Monday, February 23, 2009

THE GOLDEN AGE OF GARBAGE



as my husband and I walked through sweetwater park yesteday, we noticed a lot of garbage tangled in the rocks and winter branches along the water's edge. this is a divinely beautiful place. it's a bandaid we use to place over our craving for deeper woods. as a space, it offers a modicum of personal reflection to soul-weary city dwellers.

sweetwater park has running through it a giant urban river with rocks that look like petrified tree trunks. on days when the water's low, you can walk out across the broad width of it. but despite it's magnificence, it also carries a negative charge. friends warn us not to swim in the waters, for it's downstream from the big city and therefore extremely polluted. people get sick after touching it. there's a corpse of a giant cotton mill whose bricks were made by slaves. we passed "lynch st." on the way in. we've started to notice a population of gray herons hanging around the small rapids. they are immigrants from more southern places and have somehow acclimated to the colder waters. this environment makes for a rather bizarre mix of nature and human history, of healing in the midst of residue. visits here often become symbolic for us.

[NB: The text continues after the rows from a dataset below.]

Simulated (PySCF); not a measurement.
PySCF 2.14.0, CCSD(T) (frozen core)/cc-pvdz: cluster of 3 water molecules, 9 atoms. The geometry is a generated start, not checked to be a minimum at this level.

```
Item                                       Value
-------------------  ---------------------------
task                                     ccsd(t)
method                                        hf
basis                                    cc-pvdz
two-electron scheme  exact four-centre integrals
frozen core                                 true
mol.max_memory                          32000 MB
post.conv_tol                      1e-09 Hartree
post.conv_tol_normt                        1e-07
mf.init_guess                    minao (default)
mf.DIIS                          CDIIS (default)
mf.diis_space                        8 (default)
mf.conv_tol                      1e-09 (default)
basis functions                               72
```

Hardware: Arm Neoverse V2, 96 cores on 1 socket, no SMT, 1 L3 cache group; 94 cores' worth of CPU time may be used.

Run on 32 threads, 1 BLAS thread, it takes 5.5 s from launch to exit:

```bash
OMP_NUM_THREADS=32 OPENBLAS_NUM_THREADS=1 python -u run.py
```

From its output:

this time (2.22) garbage was the theme of our visit.

everyone I know is liquidating. Dimitri Orlov recommends that in seriously downturned economic times, it's better to have physical goods than cash stored away in banks. if the currency is devalued, you can always trade, sell or make good use of your things. . .in extreme cases, you can burn them for heat, or pick through them for nutrients. . .

high captialism created stockpiles of wasteful things, which are now being shaken down and freed up at unprecedented rates. All this junk now floods the independent markets for repurposing. As starving artist types we know what to do in such a golden river of junk and disorder. . .this is a golden age of sorts.

("starve:" it's only a relative term for us americans. . . it may mean no ipods, no cable tv, no new cars or designer clothes, meager travel. . .unrenovated living quarters, vintage computers and outdated operating systems, gardens in empty lots. . .we're make-do citizens but are quite artsy in how we fashion our junk and make use of our free time. . . and we're inclined to survive quite well these next couple of years.)